Mark Kantrowitz is the publisher of Fastweb.com and FinAid.org, Web sites about planning and paying for college.
UPDATED MAY 12, 2012, 11:14 PM
The solution to the college debt problem is to increase government grants, especially to low- and moderate-income students. But unfortunately, federal and state governments have been cutting their investment in higher education.
Congress cut $8 billion per year out of the Pell Grant program last year and an additional $2 billion or so from the program this year. States cut their appropriations for postsecondary education on average by a record 7.6 percent in 2011-12, according to the Illinois Grapevine report. Those state cuts are the primary driver of public college tuition inflation.
Some students have responded to these cuts by switching from four-year colleges to two-year colleges. This had led to fewer low-income students getting bachelor's degrees, as noted by a report from Congress’s Advisory Committee on Student Financial Assistance. Inadequate need-based grants are responsible for about half of the decline in bachelor's degrees by these students.
Finally, some students opt out of college entirely because they can’t afford the cost.
An analysis by Mark Kantrowitz of the 2007-08 National Postsecondary Student Aid Study from the National Center for Education Statistics.
The net cost of a bachelor’s degree represents more than half of total family income for low-income students, compared to almost a quarter for middle-income students and less than a sixth for high-income students, according to an analysis of data from the 2007-08 National Postsecondary Student Aid Study.

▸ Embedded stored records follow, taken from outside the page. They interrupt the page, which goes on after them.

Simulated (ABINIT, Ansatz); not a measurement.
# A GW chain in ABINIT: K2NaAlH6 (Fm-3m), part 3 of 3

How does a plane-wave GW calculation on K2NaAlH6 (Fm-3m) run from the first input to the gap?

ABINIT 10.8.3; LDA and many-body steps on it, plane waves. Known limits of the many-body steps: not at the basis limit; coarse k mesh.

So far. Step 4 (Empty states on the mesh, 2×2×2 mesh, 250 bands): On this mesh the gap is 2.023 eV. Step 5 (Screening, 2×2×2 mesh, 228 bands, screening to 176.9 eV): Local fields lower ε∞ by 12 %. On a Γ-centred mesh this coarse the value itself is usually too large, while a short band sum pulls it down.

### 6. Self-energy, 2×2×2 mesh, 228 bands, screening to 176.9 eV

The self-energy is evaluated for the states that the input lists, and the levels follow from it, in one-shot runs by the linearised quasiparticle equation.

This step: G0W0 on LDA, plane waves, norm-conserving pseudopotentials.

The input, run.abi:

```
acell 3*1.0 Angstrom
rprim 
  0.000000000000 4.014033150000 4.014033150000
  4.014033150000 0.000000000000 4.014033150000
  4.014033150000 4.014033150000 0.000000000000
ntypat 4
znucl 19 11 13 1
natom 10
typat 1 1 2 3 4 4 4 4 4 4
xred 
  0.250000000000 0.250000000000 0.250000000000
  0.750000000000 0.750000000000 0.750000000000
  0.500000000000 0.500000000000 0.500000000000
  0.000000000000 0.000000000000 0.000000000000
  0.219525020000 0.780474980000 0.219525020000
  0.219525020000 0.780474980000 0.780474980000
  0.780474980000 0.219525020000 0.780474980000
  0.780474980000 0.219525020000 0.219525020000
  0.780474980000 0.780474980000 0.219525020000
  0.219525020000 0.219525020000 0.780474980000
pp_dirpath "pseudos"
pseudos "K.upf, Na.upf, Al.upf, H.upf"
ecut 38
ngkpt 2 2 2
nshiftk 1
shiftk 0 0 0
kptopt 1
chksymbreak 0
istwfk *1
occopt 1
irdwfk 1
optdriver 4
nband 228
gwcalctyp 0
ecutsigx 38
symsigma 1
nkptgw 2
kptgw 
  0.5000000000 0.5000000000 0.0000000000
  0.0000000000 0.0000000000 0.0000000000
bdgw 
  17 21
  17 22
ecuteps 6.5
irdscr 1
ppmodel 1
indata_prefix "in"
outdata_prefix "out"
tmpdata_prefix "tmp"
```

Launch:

Cutting government investment in higher education is short-sighted. Not only do bachelor's degree recipients earn 70 percent to 80 percent more than high school graduates, they also pay more than twice as much in federal income tax. The grants are paid back by increased tax revenue within a decade. Since most people have a 40-year work life, that’s 30 years of pure profit to the federal government.
An investment in higher education is not just an investment in the future of the individual student, but also an investment in the future of the United States. There is no better investment for the federal government than investing in our greatest resource, our people.